Today's the deadline for telecom industry members to advise Industry Minister Tony Clement on how to get out of the mess the CRTC so inconveniently dropped in his lap in the Globalive Wireless Management Corp. decision.
Undoubtedly, the incumbents aren't be offering any quick fixes that would help a potential well-funded competitor off the mat.
Telus Corp., for example, put out a press release warning that if the government overturns the CRTC decision, “it would render meaningless Canada's laws on foreign ownership not just for wireless firms, but also for broadcasters, media, cable companies and wireline telecommunications firms that are governed by the same regulations.” Changes to the foreign ownership rules, it said, must be enacted by Parliament not “snuck in through the back door.” Telus, Shaw Communications and wireless startup Public Mobile Holdings were also part of a group that bought an ad in an Ottawa political newsletter to make sure the minister got the point. Presumably, Clement's office also got a few briefs written by lobbyists making the same point.

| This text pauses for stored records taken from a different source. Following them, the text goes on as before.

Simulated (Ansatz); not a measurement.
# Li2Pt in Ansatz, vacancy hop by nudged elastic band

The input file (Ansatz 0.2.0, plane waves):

Not so hidden message: We'll raise bloody hell if you overturn the CRTC.
Meanwhile Rogers Communications Inc. and startup DAVE Wireless were quoted as generously being willing to buy some of Globalive's spectrum, to help finish off the carcass.
Globalive, which hopes to go to market under the Wind Mobile brand, is not averse to playing the publicity game either, though. It put out a release saying that because it still can't launch, some 400 of its employees in Calgary and the Toronto area this week are volunteering at nine public agencies ranging from food banks to a homework club.
Not so hidden message: We can only be charitable for so long. Don't put 400 people out of work.
On the other hand, the incumbents are right: Clement can't merely dump the CRTC ruling, unless the facts change. And they won't unless Globalive comes up with more Canadian investment.
Telecom consultant Mark Goldberg has suggested
in a blog that Clement can help in one way: Clarify how Globalive can “Canadianize” its debt, which is where the CRTC ruling was vague. That would help the startup without getting into foreign ownership laws.
Then all Globalive has to do is find the money.